0

I have dagA (cron 5am) and dagB (cron 6am). Both of these ingest the data from somewhere and dump into the datalake. Now I want dagC (an ETL job) to wait for both dagA and dagB to complete.

I am using an ExternalTaskSensor instead of a TriggerDagRunOperator since I don't believe the ingestion layer should trigger anything downstream. I've read similar questions stating I should run the dags at the same time.

Now, this part confuses me because if I am to follow this, does this mean all my airflow jobs will start at the same time and the downstream jobs keep poking until the upstream is ready? Does that also mean dagA and dagB have to start at the same time even though they have no dependency between each other?

dagA = DAG('dagA', description='dagA',
          schedule_interval='0 5 * * *',
          start_date=datetime(2017, 3, 20), catchup=False)
dagB = DAG('dagB', description='dagB',
          schedule_interval='0 6 * * *',
          start_date=datetime(2017, 3, 20), catchup=False)
dagC = DAG('dagC', description='dagC',
          schedule_interval=None,
          start_date=datetime(2017, 3, 20), catchup=False)

wait_for_dagA = ExternalTaskSensor(
    task_id='wait_for_dagA',
    external_dag_id='dagA',
    external_task_id=None,
    execution_delta=None,
    dag=dag)

wait_for_dagB = ExternalTaskSensor(
    task_id='wait_for_dagB',
    external_dag_id='dagB',
    external_task_id=None,
    execution_delta=None,
    dag=dag)

[wait_for_dagA, wait_for_dagB] >> etl_task 

I am on airflow 1.10.3.

Wai Yan
  • 582
  • 9
  • 22

1 Answers1

1

..does this mean all my airflow jobs will start at the same time and the downstream jobs keep poking until the upstream is ready?
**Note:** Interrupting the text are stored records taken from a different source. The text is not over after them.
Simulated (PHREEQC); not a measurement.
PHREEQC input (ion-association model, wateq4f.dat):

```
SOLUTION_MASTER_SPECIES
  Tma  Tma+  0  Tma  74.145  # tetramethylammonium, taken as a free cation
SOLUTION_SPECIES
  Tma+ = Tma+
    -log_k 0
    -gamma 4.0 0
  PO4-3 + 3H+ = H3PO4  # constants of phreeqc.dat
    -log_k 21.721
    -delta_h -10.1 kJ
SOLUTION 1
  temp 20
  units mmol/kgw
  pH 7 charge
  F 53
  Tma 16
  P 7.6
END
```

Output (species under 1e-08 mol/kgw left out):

  • Airflow jobs will start at the same time only if you want (but there's no requirement as such).
  • The downstream jobs (etl_task and it's downstream dependencies) will start only post success of both wait_for_dagA and wait_for_dagB. These waiting tasks will keep poking (that's what sensors do) until the respective DAGs succeed.

Does that also mean dagA and dagB have to start at the same time even though they have no dependency between each other?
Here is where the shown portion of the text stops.